Those reading this that aspire to get some industry credentials—Master of Wine, Certified Sommelier, Master Sommelier, Certified Wine Educator, WSET Level II and Level III to name some—are well aware that part of the process/testing to acquire such post-nominals requires a blind tasting component, in addition to the various multiple choice, short answer, and essay questions. Irrefutably, it is this blind tasting exercise that causes the most angst among the candidates. Indeed, we’re aware of several instances where a person passes two or three of the required sections, only to get tripped up by the blind tasting portion—requiring these candidates to ‘retake the blind’ three or four or five times. It is so common in fact that most of these organizations now have limits, as in one can only attempt X times, and then the candidate goes back to square one and must retake all the written portions as well.

Most readers of this likely do not know Wine Geek is a former Master of Wine Candidate (a very long time ago: but the insight and experience were invaluable). MW’s—the Alpha Dogs of the wine trade—are uniformly bright, articulate, proficient writers and clearly great blind tasters. Geek asserts this last point since the tasting portion of the MW exam is far and away the most grueling: the candidates must taste 36 wines (three separate sessions comprised of 12 wines each) and try to determine their provenance as well as answer questions or comment on grape varietal, production methods, age and other pertinent information. Geek assures you it is a completely different universe from just trying to tell a Cabernet from a Pinot Noir or a New World Cabernet from a Bordeaux! The good news about the brutal MW tasting is that they are very fair: the wines used are classic, high-quality wines, i.e., if one has a flight comprised of Left Bank Bordeaux (for example), the wines in the lineup would be 2nd and 3rd growth wines, not some low-end unclassified wannabes. The notion is the classic wines have a classic taste, so anyone versed in wines can readily identify them. And now we arrive at the gist of this missive.
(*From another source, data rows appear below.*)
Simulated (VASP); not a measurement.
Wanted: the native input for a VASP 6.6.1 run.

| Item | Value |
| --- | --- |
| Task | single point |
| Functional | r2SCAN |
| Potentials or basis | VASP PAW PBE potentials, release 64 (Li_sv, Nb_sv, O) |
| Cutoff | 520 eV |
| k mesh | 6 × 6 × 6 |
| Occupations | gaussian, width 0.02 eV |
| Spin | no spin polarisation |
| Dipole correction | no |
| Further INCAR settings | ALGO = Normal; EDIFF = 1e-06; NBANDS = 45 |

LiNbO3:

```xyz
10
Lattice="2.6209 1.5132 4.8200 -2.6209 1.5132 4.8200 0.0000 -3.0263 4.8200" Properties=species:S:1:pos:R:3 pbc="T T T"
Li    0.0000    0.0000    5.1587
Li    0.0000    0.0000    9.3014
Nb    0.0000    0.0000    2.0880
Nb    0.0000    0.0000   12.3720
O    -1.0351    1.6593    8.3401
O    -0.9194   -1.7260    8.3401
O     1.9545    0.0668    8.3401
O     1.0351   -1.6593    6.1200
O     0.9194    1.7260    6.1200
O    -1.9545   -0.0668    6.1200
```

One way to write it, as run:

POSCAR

The word classic in this use is fairly amorphous: classic to whom, classic compared to what? However generally speaking, the fine wine world of much of the 20th century—provided by France and commercialized by the Brits—was pretty static: for example, pertaining to Bordeaux, it was the same 100 or so properties, mostly owned by the same families for generations with the same winemaker typically at the helm for 30 or 40 years. So there was consistency of style, consistency of methods of production: no roto-fermenters or centrifuges popping up in Bordeaux during this time…the biggest innovation was stainless steel fermenters which slowly came into use starting in the sixties (Chateau Haut Brion—American owned by the way– being the first). And the weather—though obviously with variances from vintage to vintage—was predictable, keeping ripeness in particular within a small range. Of course, the terroir and cépage were more or less constant, so these classic wines were indeed consistent in style and quality, and sometimes had a specific ‘marker’ or personality trait, hence an experienced taster could identify specific wines, or at least specific villages in a blind tasting.

Today however, there are many changes which have diminished this relative uniformity of properties and even entire regions. Without intending to issue political opinions, if Geek has asked 50 or 60 vintners—in France, Italy and the USA about Global Warming over the past year, 100% (not 99%) have acknowledged it as an issue. This increase in temperatures, along with improved vineyard practices over the past decade or two that maximize healthy fruit and ripeness is why the overall quality of wines has increased; there used to be a lot of green moderately priced Red Bordeaux years ago, not so much anymore. And even in places like Napa or Australia where achieving ripeness was rarely an issue, this extra ripeness led to richer, more polished wines—just what the wine reviewers liked. Now it is quite normal for Napa Cabernet to clock in at 14.8 to 15.5 alcohol. And Global Warming is just getting warmed up, so to speak.

As for the subject at hand—blind tasting—imagine cutting your teeth on Bordeaux and Cabernet wines of the seventies and eighties and developing all of your paradigms as to what tastes like what…and then you get dropped into 2019. Today’s MW candidates could have in front of them a group of twelve wines that include some high quality classified Bordeaux (today ripe, polished and 14+ alcohol), Cabernets from Napa, Colchagua, Margaret River, and for good measure Cabernet-influenced bottlings from Ribera del Duero and Priorat. Very few of these are ‘classic’ anymore…whatever that means. Good luck to these new candidates; we’re pretty sure even Michael Broadbent would lose his MW tasting epaulets if he had to redo the exam today.

The best news is that as the trade has acknowledged this problem (or shall we say change); the industry at large is making adjustments. Bordeaux just authorized a handful (7) of new grapes that ripen less easily than Merlot; Geek has talked with a couple of Napa vintners that are changing canopy management tactics and edging back toward the old ‘California sprawl’ (where the fruit was partially shaded by the canopy—as opposed to being essentially hung out on a clothesline, as has been the norm for the past decade or so). Different clones. Different rootstocks. Harvesting changes.  As is normal when things tilt too much in one direction, the pendulum is starting to swing the other way. If the adjustments and considerations increasingly come into play, perhaps that word classic will be in play again as well. Good news for blind tasters!